“This announcement by the Food and Agriculture Organization should ring alarm bells in capitals around the world," said Chris Leather, policy advisor for Oxfam. "Hundreds of thousands of people are already feeling the impact of rapidly increasing food prices. Good harvests are offsetting the worst for many but if prices remain high it will be just a matter of months before the world’s poor are hit by another major food price crisis. Governments need to act now and act together to stop the rot.”
High global food prices risk hunger for millions of people. Poor people in developing countries spend up to 80 per cent of their income on food. "For them high food prices mean selling off their land or sacrificing their child’s education simply to put food on the table,” Leather said.
Oxfam is urging the Committee on Food Security, the global body responsible for tackling hunger, to establish a taskforce of government ministers from rich and poor countries to develop an emergency response plan by June. This plan must act to share information on food stocks, coordinate trade policies and regulate food commodity markets. In the longer term it must address the underlying causes of food price volatility including the neglect of poor farmers and a lack of social safety nets for poor consumers.

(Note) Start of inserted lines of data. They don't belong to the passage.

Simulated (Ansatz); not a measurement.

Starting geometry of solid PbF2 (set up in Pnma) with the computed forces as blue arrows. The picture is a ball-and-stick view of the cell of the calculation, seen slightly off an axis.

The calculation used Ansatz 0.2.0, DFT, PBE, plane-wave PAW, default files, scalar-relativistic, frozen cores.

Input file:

“G20 Finance Ministers, who will meet in Paris later this month, must ensure commodity markets are more transparent and do not undermine the right to food," Leather said. "They must increase investment in smallholder agriculture — paying particular attention to the solutions investing in women farmers will bring to the equation — and ensure that poor countries get the support they need to cope with rising food import bills.
“Governments must avoid repeating the mistakes of the past when countries reacted to spiralling prices by banning exports and hoarding food," he countined. "This will only make the situation worse and it is the world’s poorest people who will pay the price.”